Data exploration is typically conducted using a combination of automated and manual activities.[1][2][3] Automated activities can include data profiling or data visualization or tabular reports to give the analyst an initial view into the data and an understanding of key characteristics.[1]

This is often followed by manual drill-down or filtering of the data to identify anomalies or patterns identified through the automated actions. Data exploration can also require manual scripting and queries into the data (e.g. using languages such as SQL or R) or using spreadsheets or similar tools to view the raw data.[4]

All of these activities are aimed at creating a mental model and understanding of the data in the mind of the analyst, and defining basic metadata (statistics, structure, relationships) for the data set that can be used in further analysis.[1]

Once this initial understanding of the data is had, the data can be pruned or refined by removing unusable parts of the data (data cleansing), correcting poorly formatted elements and defining relevant relationships across datasets.[2] This process is also known as determining data quality.[4]

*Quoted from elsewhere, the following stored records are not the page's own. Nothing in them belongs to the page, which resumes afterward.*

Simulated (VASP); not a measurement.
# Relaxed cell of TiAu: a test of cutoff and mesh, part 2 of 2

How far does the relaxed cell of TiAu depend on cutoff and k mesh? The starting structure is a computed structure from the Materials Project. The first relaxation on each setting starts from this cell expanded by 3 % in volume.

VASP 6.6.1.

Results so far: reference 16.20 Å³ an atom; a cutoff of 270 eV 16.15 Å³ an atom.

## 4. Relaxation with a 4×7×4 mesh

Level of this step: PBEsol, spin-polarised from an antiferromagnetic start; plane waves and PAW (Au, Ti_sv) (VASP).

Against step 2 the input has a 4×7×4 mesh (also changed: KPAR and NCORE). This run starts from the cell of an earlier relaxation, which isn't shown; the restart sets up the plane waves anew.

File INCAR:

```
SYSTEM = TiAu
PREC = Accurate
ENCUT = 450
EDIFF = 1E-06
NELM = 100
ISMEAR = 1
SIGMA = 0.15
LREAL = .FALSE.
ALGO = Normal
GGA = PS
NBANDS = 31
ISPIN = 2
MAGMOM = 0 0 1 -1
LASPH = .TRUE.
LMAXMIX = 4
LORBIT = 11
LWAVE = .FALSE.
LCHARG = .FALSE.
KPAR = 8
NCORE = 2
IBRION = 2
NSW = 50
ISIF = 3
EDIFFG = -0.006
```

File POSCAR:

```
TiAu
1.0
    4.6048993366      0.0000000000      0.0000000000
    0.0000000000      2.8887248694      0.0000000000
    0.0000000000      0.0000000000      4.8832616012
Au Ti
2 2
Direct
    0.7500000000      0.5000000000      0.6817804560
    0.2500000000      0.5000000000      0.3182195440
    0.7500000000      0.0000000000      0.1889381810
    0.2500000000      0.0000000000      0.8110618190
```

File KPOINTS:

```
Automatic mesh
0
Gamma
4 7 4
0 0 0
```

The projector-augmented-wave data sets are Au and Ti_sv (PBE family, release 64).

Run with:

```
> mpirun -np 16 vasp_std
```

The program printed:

Data exploration can also refer to the ad hoc querying or visualization of data to identify potential relationships or insights that may be hidden in the data and does not require to formulate assumptions beforehand.[1]

Traditionally, this had been a key area of focus for statisticians, with John Tukey being a key evangelist in the field.[5] Today, data exploration is more widespread and is the focus of data analysts and data scientists; the latter being a relatively new role within enterprises and larger organizations.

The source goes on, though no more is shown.